The real shame is that this is ultimately a screwball comedy that’s decidedly lacking in screwballs — Julianne, Michael, and even Kimmy are all so middle-of-the-road it’s impossible to tell whether any of them would really make a good couple. Other things it’s lacking: witty dialogue, winning performances (with the big exception of Everett, who could easily see this turn into an Oscar nomination), and the stripe of ingenious situational comedy that can turn a shallow character into someone worth caring about. What it’s got going for it is a single gentle lesson on a universal truth — we change, the people we love change, and drifting apart can be painful. Of course, if you’re fully cognizant of all that on the way into the theater, the ending of My Best Friend’s Wedding is simply a foregone conclusion.

Dellamorte Dellamore

82/100

Francesco Dellamorte has a bit of a problem. He’s the live-in watchman at Buffalora Cemetery in northern Italy, where the corpses are crawling back out of their graves after spending a mere week or so in the ground. As you can imagine, that’s something of a nuisance, but if he reports it to the authorities, he’s certain of one thing — they’ll shut down the cemetery to investigate, and Francesco will be out of a job. Since he can’t have that happening, he keeps a loaded pistol with him, which he carries to the door whenever he answers a knock. It’s usually just one of them coming back, and a single bullet blown solidly through the head — where have you gone, George Romero? — takes a zombie down easily enough. For a misanthrope like Francesco, it’s a pretty good gig.

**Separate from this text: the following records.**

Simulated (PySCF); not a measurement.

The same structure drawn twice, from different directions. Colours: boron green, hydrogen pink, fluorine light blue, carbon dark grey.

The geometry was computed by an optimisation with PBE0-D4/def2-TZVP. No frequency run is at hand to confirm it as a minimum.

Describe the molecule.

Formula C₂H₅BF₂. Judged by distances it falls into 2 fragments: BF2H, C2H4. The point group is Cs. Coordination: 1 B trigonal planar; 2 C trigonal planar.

Surrounded by death, and with only the clumsy and deformed Gnaghi for company, Francesco’s life is pretty stable until he falls for a mourning widow. Anna Falchi plays the object of his desire (known in the credits as “She”), whom he seduces in the Buffalora Ossuary (where the bones of the dead are deposited); the two indulge their strange affections on her poor husband’s grave. Naturally, the old man comes back. The woman dies in her spouse’s ensuing fit of jealous violence, and Francesco is stricken with despair. Naturally, She comes back again. And again.

That’s only the surface of the remarkable Dellamorte Dellamore. You might expect even a stylish horror director to milk these situations for all they’re worth, but Michele Soavi knows that zombie hijinks have been done to death by such precocious directors as Sam Raimi and Peter Jackson. Accordingly, the movie never stops moving, twisting and turning its way to an oddly existential climax. The scenario, written for the screen by Gianni Romoli from a comic book scenario by Tiziano Sclavi, concentrates on the human characters rather than the zombies, and gives as much play to turmoil of the spirit as it does to the carnage that spills from the body. The world of Francesco Dellamorte runs parallel to George Romero’s zombie apocalypse. Like Romero’s trilogy, and quite unlike many of its imitators, Dellamorte Dellamore is a zombie movie with character.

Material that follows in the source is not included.